Why You Keep Getting Turned Down for Jobs (and How to Turn Things Around)

To say that getting turned down for multiple jobs is discouraging is an understatement. Not only can this affect you financially, it can also erode your self-esteem.

If you are experiencing repeated rejection from employers, you can turn things around. However, you must first understand why employers aren’t hiring you.

3 Reasons You Keep Getting Turned Down for Jobs

It can be easy to berate yourself or ask “what is wrong with me?” when you can’t seem to get hired. But this mindset won’t help you. What will help is understanding what’s keeping the rejection cycle in motion.

Here are a few reasons why potential employers reject job candidates:

1. They are competent but not warm — You might have intelligent, accurate answers to every question thrown at you during an interview, the necessary credentials for the job, and a good work history. But if you aren’t warm and interesting, employers may pass on you.

2. They lack basic interview skills — This can be the case even if the person is 100 percent qualified for a job. A lack of interview skills can send employers running as they want to hire professionals who are effective communicators.  

3. Their social media accounts are unprofessional — Today’s professional must maintain social media accounts that contain only appropriate content if they want to maintain a job. Employers don’t want to onboard someone who will make their company look bad. Social media is such a big deal to employers that 48 percent of them have turned down job seekers based on what they see on their Facebook, Instagram, and Twitter profiles.

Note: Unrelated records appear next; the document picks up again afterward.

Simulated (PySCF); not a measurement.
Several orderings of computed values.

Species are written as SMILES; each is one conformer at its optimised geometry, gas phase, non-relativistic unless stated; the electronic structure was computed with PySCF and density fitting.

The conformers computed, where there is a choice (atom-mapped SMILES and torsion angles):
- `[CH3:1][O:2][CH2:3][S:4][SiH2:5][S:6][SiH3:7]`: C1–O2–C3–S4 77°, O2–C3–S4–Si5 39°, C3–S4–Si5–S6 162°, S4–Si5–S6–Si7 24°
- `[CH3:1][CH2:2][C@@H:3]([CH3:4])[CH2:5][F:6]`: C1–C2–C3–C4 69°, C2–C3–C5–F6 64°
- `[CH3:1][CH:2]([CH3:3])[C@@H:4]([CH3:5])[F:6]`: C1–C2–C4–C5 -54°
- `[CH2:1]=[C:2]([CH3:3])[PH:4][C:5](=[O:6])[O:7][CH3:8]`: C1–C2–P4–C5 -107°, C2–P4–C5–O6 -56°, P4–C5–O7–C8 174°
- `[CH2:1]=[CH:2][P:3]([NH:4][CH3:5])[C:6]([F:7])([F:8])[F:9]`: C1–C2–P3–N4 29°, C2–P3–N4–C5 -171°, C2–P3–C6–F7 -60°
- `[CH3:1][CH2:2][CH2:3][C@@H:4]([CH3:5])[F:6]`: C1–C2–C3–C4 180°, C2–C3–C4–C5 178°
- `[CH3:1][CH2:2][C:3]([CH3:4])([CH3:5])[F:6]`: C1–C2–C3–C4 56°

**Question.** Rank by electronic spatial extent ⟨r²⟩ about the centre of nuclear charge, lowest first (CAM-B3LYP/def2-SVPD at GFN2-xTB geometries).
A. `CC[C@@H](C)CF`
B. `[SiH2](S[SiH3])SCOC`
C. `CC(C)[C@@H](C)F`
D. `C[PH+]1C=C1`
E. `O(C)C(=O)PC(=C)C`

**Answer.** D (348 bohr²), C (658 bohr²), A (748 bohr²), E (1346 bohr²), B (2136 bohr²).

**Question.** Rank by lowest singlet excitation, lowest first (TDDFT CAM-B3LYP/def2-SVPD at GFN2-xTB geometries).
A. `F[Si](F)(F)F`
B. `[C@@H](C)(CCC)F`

Ways to Interrupt the Cycle of Rejection from Potential Employers

If any of the scenarios mentioned above apply to you, great! That means you can fix the issues that are keeping you unemployed. Here are a few ways to interrupt the cycle of rejection from employers:

— Practice your interviews and adjust your vibe accordingly. “Ask a good friend to meet over coffee (you’re buying) and practice your responses. Have (him or her) point out if you’re being stiff, long-winded, or seem bored yourself,” wrote a contributor to The Muse.  

— Learn proper interview skills. You can glean these skills from a book, credible YouTube videos, a career coach, or a friend who seems to be a master at acing interviews. You may have to test drive these skills in a few live interviews before you land a job.

— Clean up your digital footprint. This is probably the easiest way to make yourself more hireable. Delete photos, posts, and even friends that could make employers second guess your professionalism. TimeHop, a service “which pulls in your entire social media history and shows you exactly what you posted daily to each platform in past years,” can help with this.

What steps will you take to encourage potential employers to offer you a job?